The annual General Assembly of the Unitarian Universalist Association is returning this summer to the home of Voodoo Doughnut, Powell’s Books, the Japanese Garden, and scores of locavore restaurants and microbreweries. Thousands of Unitarian Universalists will gather June 24–28, 2015, in Portland, Ore., to focus on climate justice and conduct the business of the UUA. The provocative and influential Cornel West will deliver the 2015 Ware Lecture, GA’s keynote address.
Organizers expect General Assembly 2015 to draw upwards of 6,000 registrants to Portland, according to Ken Wheeler, district GA coordinator, which would make it one of the largest gatherings of UUs ever.
Registration for GA 2015 begins on Monday, March 2 at 9:00 a.m. PST, said Janiece Sneegas, director of General Assembly and Conference Services. Hotel registration also will open at that time. Everyone who plans to attend GA must register, and while there is on-site registration, registration fees increase after April 30.
Volunteers who donate at least 24 hours of service (14 hours for youth) do not pay a registration fee, Wheeler noted. About 200 to 300 volunteers are needed, he said. Opportunities to sign up as a volunteer also begin on March 2.
While registrants may make their own housing arrangements for Portland, there are five hotels designated by the UUA for GA with blocks of rooms at special rates reserved for registrants. Most events will be held in the Oregon Convention Center, 777 NE Martin Luther King Jr. Blvd., next to four of the hotels. There are also other housing options, including dormitory rooms at Portland State University.

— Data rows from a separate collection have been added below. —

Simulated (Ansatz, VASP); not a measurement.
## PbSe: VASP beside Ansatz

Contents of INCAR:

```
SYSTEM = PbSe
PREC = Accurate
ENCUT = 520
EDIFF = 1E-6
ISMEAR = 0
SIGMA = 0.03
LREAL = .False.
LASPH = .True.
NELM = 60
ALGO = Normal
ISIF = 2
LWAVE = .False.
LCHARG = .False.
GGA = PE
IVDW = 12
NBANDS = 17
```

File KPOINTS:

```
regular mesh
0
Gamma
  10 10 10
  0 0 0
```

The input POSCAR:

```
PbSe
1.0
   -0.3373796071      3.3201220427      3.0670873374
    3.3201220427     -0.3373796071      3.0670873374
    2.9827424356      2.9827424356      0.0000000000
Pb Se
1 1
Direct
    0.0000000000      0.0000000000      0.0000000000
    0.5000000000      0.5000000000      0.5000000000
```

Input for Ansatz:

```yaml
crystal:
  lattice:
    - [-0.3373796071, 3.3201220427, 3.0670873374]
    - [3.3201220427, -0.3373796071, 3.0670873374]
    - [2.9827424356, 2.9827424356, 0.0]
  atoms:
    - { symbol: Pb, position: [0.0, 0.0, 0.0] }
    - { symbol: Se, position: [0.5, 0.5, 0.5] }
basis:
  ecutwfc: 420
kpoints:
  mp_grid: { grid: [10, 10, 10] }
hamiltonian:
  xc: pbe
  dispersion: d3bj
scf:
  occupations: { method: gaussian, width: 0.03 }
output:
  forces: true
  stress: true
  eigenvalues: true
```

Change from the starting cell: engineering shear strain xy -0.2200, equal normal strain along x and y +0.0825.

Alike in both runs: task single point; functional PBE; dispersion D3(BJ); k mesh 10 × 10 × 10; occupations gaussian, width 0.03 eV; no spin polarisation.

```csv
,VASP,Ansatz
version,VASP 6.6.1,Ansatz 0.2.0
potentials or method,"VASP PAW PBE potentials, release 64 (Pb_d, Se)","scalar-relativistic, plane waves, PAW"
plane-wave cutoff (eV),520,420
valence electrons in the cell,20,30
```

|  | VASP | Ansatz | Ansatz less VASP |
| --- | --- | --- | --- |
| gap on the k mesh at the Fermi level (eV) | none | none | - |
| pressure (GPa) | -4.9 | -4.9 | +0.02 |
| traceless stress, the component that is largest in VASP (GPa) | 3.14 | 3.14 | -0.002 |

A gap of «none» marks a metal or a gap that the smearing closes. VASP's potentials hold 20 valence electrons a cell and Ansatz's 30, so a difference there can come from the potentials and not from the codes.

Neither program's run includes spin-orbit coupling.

Some GA-affiliated housing options, including the Hilton Portland & Executive Tower and dormitory rooms at Portland State University, are across the river from the convention center, but the city’s transportation system is very good, Sneegas said. “It works, it’s accessible, and runs in a timely fashion.” All registrants will receive a free pass to ride the Portland transit system, TriMet.
“Part of the ‘Building a New Way’ theme of General Assembly will be about building a new way to save our Earth and ourselves in the face of climate change,” said Alex Kapitan, the UUA’s Congregational Advocacy and Witness program coordinator. “The new Commit2Respond campaign led by UU groups across our faith movement will have a strong presence at General Assembly.”
GA attendees will have incredible opportunities to delve into environmental justice, Kapitan said: a climate justice–focused public witness event, multiple environmental justice workshops in every workshop block, a pre-GA UU College of Social Justice youth program on climate justice, and a post-GA daylong environmental justice tour of Portland sponsored by UU Ministry for Earth.
The public witness event will be held in partnership with the Lummi Nation, who are on the frontlines of climate change and environmental degradation. Not only is the coastal ecosystem that provides their way of life already being dangerously affected by climate change, Kapitan said, but they are fighting to keep a massive coal port from being built on their sacred lands. “In a powerful and spiritual public witness event, we will join together to honor our interconnectedness, acknowledge the pain and injustice of climate change, and take action to join in solidarity with all First Nations people and other frontline communities and work for climate justice,” Kapitan said.
The GA service project will raise money for the Reentry Transition Center, which provides a wide range of reentry services for about 900 formerly incarcerated men and women each year in the Portland area. It has been very successful in reducing recidivism, Wheeler said.
The Rev. Alison Beth Miller, minister of the Morristown, N.J., Unitarian Fellowship, will lead the Sunday worship service. The Rev. Marlin Lavanhar, senior minister of All Souls Unitarian Church in Tulsa, Okla., will preach at the Service of the Living Tradition.
This year’s GA will kick off the official commemoration of the 150th anniversary of First Unitarian Church of Portland. The church’s renowned choir, under the direction of Mark Slegers, minister of music, will provide a concert Thursday night, June 25.